This exhibit will cater to the serious Mustang hobbyist as well as the general public, including a story-line of how the Mustang concept was developed along with some unusual models.

The Mustang began as a brilliant business model: You start with a reliable but inexpensive car, the Falcon, which is well-established that no costly engineering is needed. Then, you design a body with an appealing and unique shape — a short deck and a long hood. Give it a base price that suggests almost anyone can afford to buy one. Then, offer it with enough options that it can become anything its owner desires: a practical and thrifty six-cylinder runabout, a high-performance muscle car, or a sporty-looking luxo-cruiser. Introduce it to the public in a high profile venue: the 1964World’s Fair in New York.
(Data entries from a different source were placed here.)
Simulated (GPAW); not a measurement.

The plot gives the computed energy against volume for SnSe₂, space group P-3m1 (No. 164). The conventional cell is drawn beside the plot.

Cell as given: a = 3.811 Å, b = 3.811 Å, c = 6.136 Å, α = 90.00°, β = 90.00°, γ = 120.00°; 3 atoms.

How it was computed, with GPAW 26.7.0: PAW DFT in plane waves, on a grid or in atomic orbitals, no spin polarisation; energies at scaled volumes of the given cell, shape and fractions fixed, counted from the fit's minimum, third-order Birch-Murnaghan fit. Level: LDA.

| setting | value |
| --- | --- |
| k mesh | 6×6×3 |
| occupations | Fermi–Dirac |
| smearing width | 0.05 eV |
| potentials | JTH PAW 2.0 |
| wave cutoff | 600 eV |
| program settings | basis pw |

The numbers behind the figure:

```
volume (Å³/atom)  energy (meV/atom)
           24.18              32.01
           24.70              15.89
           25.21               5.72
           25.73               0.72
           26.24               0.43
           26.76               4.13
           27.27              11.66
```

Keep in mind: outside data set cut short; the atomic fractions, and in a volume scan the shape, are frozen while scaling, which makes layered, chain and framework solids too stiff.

The idea worked; the Mustang sold like the proverbial hotcakes, and Lee Iacocca became a household name overnight. But after you achieve this remarkable success, how do you keep it going for over 50 years? That is the story that we will tell as part of this exhibit.

The exhibit covers six generations of Mustangs, as well as a few featured Mustangs such as the 1963 Mustang III Concept Show car, an early production special order prototype ordered by Henry Ford, II (1 of 3), a T-5 European Export Fastback, a Saleen prototpe, Boss Mustangs, Shelby Mustangs and many more!